DHCP, Network Manager, Centos 7 – the curious case of two IPs working at the same time

Messing around with DHCP for the raspberry pi that’s going to be aggregating syslogs.

  • Raspberry Pi running 32 bit Centos 7;  primary interface addressed using DHCP.
  • I assigned it a static DHCP allocation, a different IP.
  • Restarted the NetworkManager service.
  • Nothing seemed to happen.
  • Logged out, logged back in (using the original IP.)
  • Still works.

I guess restarting Network Manager doesn’t restart the interfaces.

But ..

$ ssh root@192.168.1.247
[..]
# ifconfig eth0
eth0: flags=4163<UP,BROADCAST,RUNNING,MULTICAST> mtu 1500
         inet 192.168.1.221 netmask 255.255.255.0 broadcast 192.168.1.255
         <snip>

It did.  But hang on … the IP address is not the one I accessed the server with!

# ip a list
1: lo: <LOOPBACK,UP,LOWER_UP> 
   <snip> 
2: eth0: <BROADCAST,MULTICAST,UP,LOWER_UP> mtu 1500 qdisc pfifo_fast state UP group default qlen 1000
    <snip>
    inet 192.168.1.221/24 brd 192.168.1.255 scope global noprefixroute dynamic eth0
       valid_lft 863962sec preferred_lft 863962sec
    inet 192.168.1.247/24 brd 192.168.1.255 scope global secondary noprefixroute dynamic eth0
       valid_lft 36515sec preferred_lft 36515sec
    <snip>

Of interest:

  1. It’s kept the old IP alive; I assume for the duration of the lease.
  2. A use case where ‘ip’ definitely trumps ‘ifconfig’. (old dog, new tricks)
  3. Not expected behaviour. Nice, but not expected.
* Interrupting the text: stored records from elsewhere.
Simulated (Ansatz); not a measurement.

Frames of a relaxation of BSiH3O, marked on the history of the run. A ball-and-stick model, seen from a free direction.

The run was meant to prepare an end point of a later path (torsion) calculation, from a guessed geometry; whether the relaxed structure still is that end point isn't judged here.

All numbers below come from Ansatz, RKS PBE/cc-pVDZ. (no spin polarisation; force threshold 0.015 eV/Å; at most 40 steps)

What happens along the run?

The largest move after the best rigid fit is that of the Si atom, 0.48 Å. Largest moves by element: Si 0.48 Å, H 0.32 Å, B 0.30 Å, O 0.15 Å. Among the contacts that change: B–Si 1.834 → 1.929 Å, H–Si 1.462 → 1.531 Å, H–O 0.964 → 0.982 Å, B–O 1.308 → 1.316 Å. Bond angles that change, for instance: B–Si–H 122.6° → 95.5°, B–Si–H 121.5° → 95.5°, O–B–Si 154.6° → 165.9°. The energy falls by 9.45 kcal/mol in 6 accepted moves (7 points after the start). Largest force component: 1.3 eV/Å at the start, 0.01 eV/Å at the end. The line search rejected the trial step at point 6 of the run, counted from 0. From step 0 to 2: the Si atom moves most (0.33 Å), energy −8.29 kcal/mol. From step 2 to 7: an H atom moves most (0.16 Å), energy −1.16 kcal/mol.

Also: useful. Puppet is telling logging clients to use the old IP.  I need a bit of time to push around the IP change: Network Manager has handled the transition for me.

Original plan was a static IP for logging. But I hoped to keep DHCP for the host, because it turns out Network Manager is getting configured much better with DHCP than it would with a static IP.  The network manager module I’ve downloaded for Puppet isn’t as simple as it first looked, and needs some testing and investigation – so I’ve left that addition on the backlog.